A special observance on Saturday, May 19 saw California Irish communities and organizations remember the victims of the Great Irish Hunger at the California Irish Hunger Memorial. This year’s Second Annual Commemoration paid tribute to all those who suffered, those who died, those who survived but who lost family members, those who were forced to emigrate and those who remained in Ireland but suffered other forms of loss because of the Great Hunger.

Ireland’s Great Hunger of 1845-1851 (also known as the Irish Famine or An Gorta Mór) is one of the most catastrophic famines in modern history. The given cause of An Gorta Mór was the failure of the potato crop, on which most Irish were solely reliant for food. However, there was enough food produced in Ireland during the years of 1845-1851, to keep most of the victims alive; but that food was taken from the Irish by (mainly English) landlords as rent. Keeping it for themselves meant sure eviction from their land and therefore sure starvation.

The memorial, located in Saint Joseph’s Cemetery was the concept of the Irish Cultural Society of Stanislaus County, San Francisco Chapter of the Irish American Unity Conference and the Campaign for a United Ireland. The Campaign for a United Ireland not only built the memorial, but also, along with the Brennan family, installed it.

Saint Joseph’s Cemetery is on the Stockton-Sonora Road. Twenty-Six Mile House was the name of the tiny community. The first settlers there were two Irishman named Dillon and Dooley. The two built a barn and maintained a change station for horses for the Kelly and Reynolds stage line. Later Dooley operated a four-horse stage line from Stockton to Knights Ferry.

By 1870 the little settlement reached its peak. It was granted a post office on May 2, 1870. Saint Joseph’s Catholic Church was built in 1886 on land donated by James Nolan.
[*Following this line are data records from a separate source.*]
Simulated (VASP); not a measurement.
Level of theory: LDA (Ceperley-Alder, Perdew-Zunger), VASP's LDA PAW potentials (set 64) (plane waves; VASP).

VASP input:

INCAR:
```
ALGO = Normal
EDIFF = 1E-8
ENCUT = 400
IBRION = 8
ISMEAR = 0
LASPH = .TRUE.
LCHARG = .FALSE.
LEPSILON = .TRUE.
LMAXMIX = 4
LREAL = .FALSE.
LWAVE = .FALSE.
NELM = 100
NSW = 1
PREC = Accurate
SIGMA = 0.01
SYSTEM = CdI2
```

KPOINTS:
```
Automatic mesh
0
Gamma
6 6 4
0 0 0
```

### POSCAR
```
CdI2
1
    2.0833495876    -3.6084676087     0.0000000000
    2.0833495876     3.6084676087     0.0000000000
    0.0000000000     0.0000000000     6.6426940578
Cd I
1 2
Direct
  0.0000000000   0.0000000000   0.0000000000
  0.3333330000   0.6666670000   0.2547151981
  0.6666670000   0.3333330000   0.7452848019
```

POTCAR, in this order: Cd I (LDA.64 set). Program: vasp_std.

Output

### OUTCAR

The settlement at Twenty-Six Mile House lasted until the 1890’s. The church was the last remaining building until it was torn down in the 1960’s. The little cemetery that filled up around the church is all that remains today. This lonely little burial ground is the final resting place for many of the Irish pioneers of that region. Brennan, Hennessy, Fitzgerald, Nolan and Kelly are just a few of the family names throughout the cemetery. The Brennan family members are the current caretakers of the cemetery.

IAUC Member and Modesto resident Sonny Clifford commented “The Irish Cultural Society of Stanislaus County, should be commended for their tremendous effort and support for today’s commemoration.”